- Records from 650 of the largest glaciers in the Himalayan range show that rate of ice loss from 2000 to 2016 is double that from the period 1975 to 2000.
- The annual glacial melt has accelerated from an average 10 inches (25 centimeters) to 20 inches (50 centimeters) and has been linked to rising average temperatures.
- The researchers constructed a 40-year record with 3D modeling, using declassified Cold War-era spy satellite images and more recent satellite photos.
- An estimated 800 million people depend on runoff from the Himalayan glaciers for irrigation, hydropower and drinking water, and could be impacted as the glacial melting accelerates and then tapers off.
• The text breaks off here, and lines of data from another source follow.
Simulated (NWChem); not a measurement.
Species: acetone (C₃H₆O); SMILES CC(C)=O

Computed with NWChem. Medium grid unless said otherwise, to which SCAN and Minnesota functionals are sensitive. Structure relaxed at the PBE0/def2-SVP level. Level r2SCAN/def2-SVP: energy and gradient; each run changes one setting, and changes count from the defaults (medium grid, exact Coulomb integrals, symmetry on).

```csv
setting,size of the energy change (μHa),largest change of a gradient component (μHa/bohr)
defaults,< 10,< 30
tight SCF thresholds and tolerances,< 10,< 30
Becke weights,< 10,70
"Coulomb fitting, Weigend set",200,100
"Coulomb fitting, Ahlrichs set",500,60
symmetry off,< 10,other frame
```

Himalayan glaciers, considered the “third pole” of the world because of the sheer volume of ice they hold, melted twice as quickly between 2000 and 2016 compared to 1975 and 2000, a new study shows.
Rising temperatures are the driving force behind the accelerating glacial melt, according to the study published June 19 in the journal Science Advances.
“Ice loss in the Himalayas has accelerated over the past four decades, and that the rates of ice loss we observe agree with the amount of atmospheric warming which has occurred,” Joshua Maurer, a glacier researcher at the Lamont-Doherty Earth Observatory at Columbia University in New York, told Mongabay over email.
The researchers relied on 40 years of satellite data from India, China, Nepal and Bhutan to understand how the glaciers transformed over time, including satellite imagery from a Cold War-era U.S. spy mission, which involved parachuting photo film over the Pacific Ocean to be captured by fighter jets mid-air. Information from that mission is helping scientists understand a new threat better: melting glaciers.
The rapid melting of Himalayan glaciers, estimated to hold 600 billion tonnes of ice and which feed major perennial river systems in the region, is already leading to more frequent and severe floods downstream. An estimated 800 million people depend on runoff from the glaciers for irrigation, hydropower and drinking water. The pattern of ice loss also poses the threat of water shortages within decades.
Between 2000 and 2016, the average temperature in the region was 1 degree Celsius (1.8 degrees Fahrenheit) higher than it was from 1975 to 2000, leading the scientists to conclude that warming was to blame for most of the observed changes.
The researchers used the satellite imagery to home in on 650 of the largest glaciers in the region and develop 3D models to capture the changes in their elevation. In recent years, they found, the glaciers have been discharging about 8 billion tons of water annually — an amount of water that would fill 3.2 million Olympic-sized swimming pools.
To develop those 3D models, the researchers needed at least two overlapping photos of the same glacier. That’s where the U.S. surveillance program came in handy.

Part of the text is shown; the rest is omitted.